Serious about comedy

The Observer gets an inside look into ECC’s spring musical, Spamalot

Jon Beltrano, Staff Writer

In practice room H245, second floor behind the theatre, across an arched promenade, every weekday night from 7 to 10 p.m., a class of twenty-two actors study their lines, shuffle the wood-panel floors and sing songs that go like this. Along with their coach and instructors, they are preparing for ECC’s Spring Musical: Spamalot; the Tony Award-winning, Chicago-born Broadway musical “lovingly ripped off” of the 1975 motion picture, “Monty Python and the Holy Grail.”

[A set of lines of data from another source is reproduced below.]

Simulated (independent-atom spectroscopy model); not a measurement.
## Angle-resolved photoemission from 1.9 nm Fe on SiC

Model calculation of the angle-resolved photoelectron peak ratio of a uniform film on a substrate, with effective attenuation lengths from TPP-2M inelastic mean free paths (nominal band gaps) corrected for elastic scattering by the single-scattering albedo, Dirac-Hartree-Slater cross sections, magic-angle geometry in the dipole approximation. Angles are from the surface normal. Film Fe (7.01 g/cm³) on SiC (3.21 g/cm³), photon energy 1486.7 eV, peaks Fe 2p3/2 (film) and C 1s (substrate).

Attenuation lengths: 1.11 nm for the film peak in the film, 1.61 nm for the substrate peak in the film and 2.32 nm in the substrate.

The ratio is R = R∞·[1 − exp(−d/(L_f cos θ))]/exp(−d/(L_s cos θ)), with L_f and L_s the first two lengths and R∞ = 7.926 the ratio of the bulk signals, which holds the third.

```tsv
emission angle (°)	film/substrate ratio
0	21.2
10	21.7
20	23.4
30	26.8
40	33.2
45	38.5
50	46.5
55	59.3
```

The two-act show stages in England 932 A.D., a divided kingdom where there is 50 percent chance of pestilence and famine. The story, narrated by a haughty historian, travels along with King Arthur and his servant Patsy, who acts as Arthur’s steed by imitating bouncing hooves through the clapping of two halves of a coconut.

Together, they recruit several misfit knights across the land of Britons. These knights include the dashingly handsome Sir Galahad, strangely flatulent Sir Bedevere, homicidally brave Sir Lancelot, the not-quite-so-brave-as-Sir-Lancelot Sir Robin and Sir Not-Appearing, who exits sheepishly after a swift appearance.

Preceding a quick stint in Camelot, the Knights of the Round Table are approached by God’s feet, who bestow a mission upon the fellowship to find the Holy Grail, and thus set them on their journey.

So far, in production the cast are frolic and their energy is perennial, as the aroma of dirty British humour stuffs the air. Settling in the corner of the dance space, guardian John G. Slawson, the artistic and musical director, conducts the musical number “Knights of the Round Table,” through the lively slamming of his piano; his hands are focused as his mind travels through each measure of the number.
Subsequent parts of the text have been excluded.